We believe that the City University of New York should be free again. Here are five reasons why:
1. It used to be free—when CUNY was white. Free access to CUNY allowed generations of southern and eastern European immigrants to achieve a better life. The city imposed tuition in 1976— the first year that the incoming class was a majority students of color. Today, 85% of New York City K-12 students are people of color. Students of color deserve the same opportunities that the city gave to previous, whiter generations of students.
2. It’s the only way to give everyone a fair start. These days, a college degree is the new high school diploma—the bare minimum level of education needed to get a decent job. Education should be a human right, not a luxury just for those who can afford it.
3. A free CUNY is possible. The city projected a budget surplus of $963 million in 2016 in a budget of $78 billion.1 For 2016, state had a surplus of $1 billion in a budget of $156 billion. A free CUNY would only cost $812 million.2 A small tax on the top 1% of earners (those making over $600,000) in New York City could easily fund a free CUNY. Let’s put our tax dollars to work to create equal opportunity for all.
4. A free CUNY will let students succeed. Tuition and living expenses are the biggest barriers to academic success for working class students, in particular students of color. The high cost of living in New York and lack of financial aid for most part-time students lead to a dropout rate of nearly 50% in the senior colleges and a non-completion rate of over 70% in Associate degree programs. Making CUNY free again will allow students to focus on their studies, not on hustling to survive, allowing thousands more students to graduate on time and pursue their dreams. Taking away financial pressure will allow students to learn for the joy of learning and helping their communities, rather than simply as a cash investment to get a better job.

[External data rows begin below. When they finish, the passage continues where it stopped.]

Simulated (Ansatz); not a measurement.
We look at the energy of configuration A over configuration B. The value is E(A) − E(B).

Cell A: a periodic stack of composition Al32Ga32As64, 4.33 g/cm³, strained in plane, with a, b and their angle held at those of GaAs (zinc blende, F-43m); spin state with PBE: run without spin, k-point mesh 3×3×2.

5. Dozens of countries have free higher education, why not NYC? Higher education is free in Argentina, Brazil, Cuba, Venezuela, Ecuador, Peru, Uruguay, Ireland, Scotland, Finland, Sweden, Norway, Denmark, Iceland, Morocco, Spain, Germany, Austria, the Czech Republic, Slovakia, Slovenia, Hungary, Greece, Russia, Poland, and others3. New York City is the richest city in the richest country in the world. If so many other countries with less money provide a free higher education to their citizens, so can we.
Questions and Answers
Sounds great, I think CUNY should be free, but how are you going to do it?
We know that making CUNY free won’t be easy, but as a movement of students and educators committed to this goal we won’t rest until we win. Our plan to make CUNY free entails first a proposed amendment to the city’s charter that will require the city to fund the CUNY system adequately through a tax on the richest 1% in New York City. If 60,000 people sign the Make CUNY Free Again petition, New Yorkers will vote by referendum to incorporate our amendment into the city charter.
Isn’t making CUNY free again too expensive?
New York City has a 2016 budget of $82 billion. New York State has a budget of $156 billion. Last year New York City and New York State had a combined budget surplus of $1.9 billion. It would cost $812 million to replace tuition at CUNY. The money is there if we as taxpayers choose to spend it that way.
Fair enough, but how likely is it that New York would get another budget surplus like that again this year?
Our charter amendment proposes an income tax on the highest 1% of earners, which would help the city pay for a free CUNY year after year. New York City hosts the most billionaires of any city in the whole world4 so we believe an additional tax on this bracket of earners could be used to give all New Yorkers a fair chance at a quality education.
Free tuition is great, but we all know the cost of living in New York is out of control. How does Free CUNY address that?
The charter amendment we are proposing will both make CUNY tuition free as well as provide students will the resources they need to make getting an education easier. We are calling on the city to provide public transportation passes to all students; a stipend for books and other school supplies; as well as provide support for students that are living below the poverty line so that they can work less and pay attention in the classroom more.